Iteratively Weighted Least Squares

  • A general algorithm is used to find the maximium likelihood estimates in GLM as many maximising equations do not have closed form solutions.

  • We consider estimating \(\beta\) by fitting a linear model with \(g(y_i)\) as response

\[ g(\mu_i) = x^\top\beta\]

  • However we often can’t compute \(g(y_i)\), therefore we consider the first order taylor series expansion:

\[ z_i = g(\mu_i)+(y_i-\mu_i)g'(\mu_i) \approx g(y_i)\]

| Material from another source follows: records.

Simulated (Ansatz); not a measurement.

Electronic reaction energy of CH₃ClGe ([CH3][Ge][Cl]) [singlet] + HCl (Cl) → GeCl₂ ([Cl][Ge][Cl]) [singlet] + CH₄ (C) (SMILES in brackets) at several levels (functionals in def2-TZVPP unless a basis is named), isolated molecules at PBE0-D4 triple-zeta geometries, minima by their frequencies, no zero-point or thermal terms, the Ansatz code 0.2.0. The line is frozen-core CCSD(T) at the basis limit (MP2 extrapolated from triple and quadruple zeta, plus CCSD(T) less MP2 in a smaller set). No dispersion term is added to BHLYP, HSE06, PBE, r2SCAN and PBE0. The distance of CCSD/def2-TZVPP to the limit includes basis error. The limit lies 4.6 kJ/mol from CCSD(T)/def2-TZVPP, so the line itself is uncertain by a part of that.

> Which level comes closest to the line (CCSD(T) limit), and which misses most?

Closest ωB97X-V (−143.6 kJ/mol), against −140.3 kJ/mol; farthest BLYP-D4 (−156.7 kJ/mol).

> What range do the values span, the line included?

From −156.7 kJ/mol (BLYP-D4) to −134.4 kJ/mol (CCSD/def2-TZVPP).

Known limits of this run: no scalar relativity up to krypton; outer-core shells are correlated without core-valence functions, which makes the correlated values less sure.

\[ \mathbb{E}[z_i]=g(\mu_i)=x_i^\top\beta,\quad\text{ as }\mathbb{E}[y_i]=\mu_i \]

\[ \mathbb{V}ar(z_i)=\mathbb{V}ar(y_i)g'(\mu_i)^2\]

  • If the values for \(\beta\) were known we could estimate \(\beta\) by weighted least squares regression, however we do not know \(z_i\) or its variance.

  • Considering \(\mathbb{V}ar(\epsilon_i)=a_i\sigma^2\) where \(a_i\) is a weight. \(W\) is a matrix with diagonal elements \(w_ii=\frac{1}{a_i}\). We have the estimate of \(\beta\) (if we knew \(z_i\)):

\[ \hat{\beta} = (X^\top WX)^{-1}X^\top Wy\]

  • As we do not know \(z_i\) we have to do it in an iterative sense.
    • Make inital guess \(\beta^0\) for \(\beta\).

    • Form \(z_i^0\) for \(z_i\) assuming \(\beta^0\) is the true value of \(\beta\). We also form \(\mu^0\)

    • Do a weighted least squares regression of \(z_i^0\) on predictors with the ith diagonal element of weight matrix \(W\) given by:

      \[ w_{ii}=\frac{A_i}{\mathbb{V}(\mu_i^0)g'(\mu_i^0)^2},\quad w_{ii}\propto\frac{1}{\mathbb{V}ar(z_i)}\]

    • This gives us our new estimate \(\beta^1\). This is continued until the estimate is stable/converged.